Creating an index document by using an existing document extractor
You can use the Ingestion API to add index documents to a pull source by using an existing document extractor. When you do this, you don't need to define any new extraction logic.
You can also create an index document by using a new document extractor or by passing attribute values.
If you use the Ingestion API to add index documents to a pull source like the advanced web crawler, you can create a new document extractor or use an existing one.
If you use the Ingestion API to add index documents to the API push source, you must provide the extractor logic inline as part of the POST request.
Depending on your use case, you can use an existing document extractor to create an index document from a file or from a URL:
-
To create an index document from a file, make a POST call to
{base-URL}/ingestion/v1/domains/{domainID}/sources/{sourceID}/entities/{entityID}/file/{documentID}?locale={locale}. Use this endpoint when you want to create an index document from a file on the machine from which you're making the call. In the request, you pass a path to the file you want indexed, like /Users/Jane/Documents/Summer/summer_activites.pdf.ImportantSearch cannot access files directly from your local file system. You must use multipart form data to upload the file as part of the request.
-
To create an index document from a URL, make a POST call to
{base-URL}/ingestion/v1/domains/{domainID}/sources/{sourceID}/entities/{entityID}/url/{documentID}?locale={locale}. In the request, you pass a URL you want indexed, like https://archive.doc.sitecore.com/xp/en/legacy-docs/web-forms-for-marketers-8.0.pdf. Sitecore Search will access the URL, extract attribute values, and create an index document representing the URL.ImportantThe URL must point to a file with a supported content type, for example, .pdf or .docx. This method cannot be used to index URLs that return HTML content.
In this example, you create an index document from the URL https://archive.doc.sitecore.com/xp/en/legacy-docs/web-forms-for-marketers-8.0.pdf. The type and name attributes will have fixed values, but for all other attributes you want to use the logic defined by a document extractor called Docs JavaScript . To do this, make a POST call to {base-URL}/ingestion/v1/domains/{domainId}/sources/{sourceId}/entities/{entityId}/url/{documentId}.

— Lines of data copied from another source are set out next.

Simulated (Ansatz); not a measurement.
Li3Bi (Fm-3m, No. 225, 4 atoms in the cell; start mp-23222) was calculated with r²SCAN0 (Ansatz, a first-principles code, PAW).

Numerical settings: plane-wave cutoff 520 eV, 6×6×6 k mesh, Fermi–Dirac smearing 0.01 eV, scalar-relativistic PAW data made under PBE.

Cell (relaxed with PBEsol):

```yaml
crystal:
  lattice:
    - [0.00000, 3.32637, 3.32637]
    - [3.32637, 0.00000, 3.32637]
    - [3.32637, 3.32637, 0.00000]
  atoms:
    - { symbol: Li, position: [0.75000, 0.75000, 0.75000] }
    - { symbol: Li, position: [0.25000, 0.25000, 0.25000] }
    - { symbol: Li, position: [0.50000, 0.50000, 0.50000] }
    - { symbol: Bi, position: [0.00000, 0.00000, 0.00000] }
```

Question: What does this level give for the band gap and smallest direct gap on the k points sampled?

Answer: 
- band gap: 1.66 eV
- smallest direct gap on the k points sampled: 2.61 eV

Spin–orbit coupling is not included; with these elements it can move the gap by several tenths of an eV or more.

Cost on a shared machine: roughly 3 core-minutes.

Here's a sample POST cURL call:
curl --location '{{base-url}}/ingestion/v1/domains/{{domain}}/sources/{{source}}/entities/{{entity}}/url/{{documentId}}?locale={{locale}}' \
--form 'https://archive.doc.sitecore.com/xp/en/legacy-docs/web-forms-for-marketers-8.0.pdfurl=@' \
--form 'fields="{\"items\": {\"type\":\"docs\",\"name\":\"Web Forms for Marketers\"}}"' \
--form 'extractorName="Docs JavaScript"' If your request is successful, you get a 200 response with this body:
{
"enqueued": true
}In the response, enqueued means that Search has added this document to its indexing queue. After a few minutes, you'll see the new document in the Content Collection section of Search.